When a trader submits an order, it doesn’t automatically go to a single exchange. Instead, the broker must decide which venue will provide the best price, fastest fill, or highest likelihood of execution. This decision-making process is called order routing.
Modern markets are fragmented, with dozens of places where trades can happen: major exchanges (NYSE, NASDAQ), electronic communication networks (ECNs), alternative trading systems (ATS), dark pools, wholesalers, and market makers. Each venue offers different liquidity, spreads, and execution quality. Smart order routers track all of this in real time, scanning the market for the best available opportunity.
Order routing is guided by regulations like best execution, which require brokers to act in the customer’s best interest. Routing decisions consider price, speed, fees, liquidity, order type, and fill probability. Complex algorithms and high-speed systems make these choices automatically, often in microseconds, to ensure traders receive the most favorable outcome.

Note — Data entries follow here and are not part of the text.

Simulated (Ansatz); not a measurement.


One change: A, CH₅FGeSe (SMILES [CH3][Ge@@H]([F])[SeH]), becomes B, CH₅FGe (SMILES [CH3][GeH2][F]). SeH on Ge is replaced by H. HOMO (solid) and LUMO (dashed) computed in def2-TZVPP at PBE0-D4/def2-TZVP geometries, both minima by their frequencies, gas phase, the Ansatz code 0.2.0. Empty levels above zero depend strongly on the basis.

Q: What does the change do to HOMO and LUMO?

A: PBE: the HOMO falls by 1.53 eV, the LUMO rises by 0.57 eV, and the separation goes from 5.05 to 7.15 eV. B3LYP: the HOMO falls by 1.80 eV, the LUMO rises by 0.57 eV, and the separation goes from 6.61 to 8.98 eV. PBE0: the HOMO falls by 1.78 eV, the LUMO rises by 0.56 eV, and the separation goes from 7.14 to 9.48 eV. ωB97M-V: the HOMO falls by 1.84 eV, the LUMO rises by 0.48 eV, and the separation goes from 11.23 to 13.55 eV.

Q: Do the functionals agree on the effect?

Order routing matters because where an order is sent can significantly impact execution price, speed, and quality. Efficient routing leads to tighter spreads, lower slippage, and better overall trading results.
Brokers evaluate several factors: the best available price (NBBO), liquidity at each venue, historical fill rates, execution speed, and transaction costs. Smart routers analyze this data in real time and direct the order to the venue offering the most favorable combination. These decisions often occur in tiny fractions of a second.
With trading spread across multiple exchanges and dark pools, no single venue reflects the entire market. Routing becomes essential to avoid missed opportunities or poor fills. Proper routing helps traders access deeper liquidity, reduce slippage, and capture better prices across venues that differ in spreads, volume, and volatility.
Some brokers receive compensation from market makers for routing retail orders to them. While this can lower trading costs for customers, it raises concerns about potential conflicts of interest. Regulatory rules require brokers to still provide best execution, meaning routing decisions must balance price improvement, cost savings, and customer protection.
A retail trader submits an order to buy 100 shares of a stock. The broker’s smart router scans NYSE, NASDAQ, Cboe, and multiple dark pools. It finds the best price in a dark pool and routes the order there, filling it slightly below the NBBO—providing a small price improvement.